Deadly day cares: Lax regulation blamed in child deaths

The Wichita Eagle, Aug. 13, 2016

http://www.kansas.com/news/local/article95526932.html

By Kelsey Ryan

 

Within his first week at Karin’s Kids day care, 5-month-old Bryce Mosier had severe diaper rash.

He had sat for hours in a wet diaper after playing in a swimming pool. Another time, his mom came to pick him up and found him asleep on his stomach, despite instructions to lay him on his back – a basic safe-sleep practice.

His parents, Tina Williams and Brock Mosier, thought about using another day care.

But family members had recommended Karin’s Kids, operated by Karin Patterson. They decided to give Patterson one more try because Bryce had only been there a few weeks.

Tina Williams remembers that last morning clearly.

Bryce gibber-jabbered in his bouncy chair as Tina got ready for work. Brock was still asleep.

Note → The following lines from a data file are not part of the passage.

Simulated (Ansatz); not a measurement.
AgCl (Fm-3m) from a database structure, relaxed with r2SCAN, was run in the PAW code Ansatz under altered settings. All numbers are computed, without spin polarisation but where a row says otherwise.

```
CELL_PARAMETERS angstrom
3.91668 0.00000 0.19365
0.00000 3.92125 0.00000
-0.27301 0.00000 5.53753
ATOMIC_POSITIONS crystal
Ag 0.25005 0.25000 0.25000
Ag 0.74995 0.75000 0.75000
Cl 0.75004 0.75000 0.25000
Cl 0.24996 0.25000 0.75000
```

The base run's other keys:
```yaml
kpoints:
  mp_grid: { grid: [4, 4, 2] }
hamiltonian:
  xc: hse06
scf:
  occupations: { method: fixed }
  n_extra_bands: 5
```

When they got to day care, Tina gave Bryce a kiss.

“I love you, Beans,” she said – his nickname because Tina ate so many burritos while pregnant.

Later that day, Patterson put Bryce down for a nap. He was on his stomach on a doubled-over Pokemon sleeping bag.

He never woke up.

Only after Bryce’s death did his parents learn that state inspectors had questioned Patterson’s ability to care for children.

Bryce’s parents – and the parents of other children who have died or been injured in Kansas day cares – say the state needs to do more to protect children. Among their concerns:

▪ Home day care providers are required to report deaths, but not injuries. The state has no idea how many children are injured in day cares each year.

▪ A 2010 state law required the state health department to establish an online database of child care providers with information about complaints. But inspection reports of day care providers are difficult for parents to find online, the links are incorrect, and complaints and inspection findings are not detailed.

▪ Day care providers are not required to have insurance under Kansas child care law, nor are they required to tell parents that they have no insurance.

▪ The number of inspectors has gone from 112 to 90 in the past four years, according to the state.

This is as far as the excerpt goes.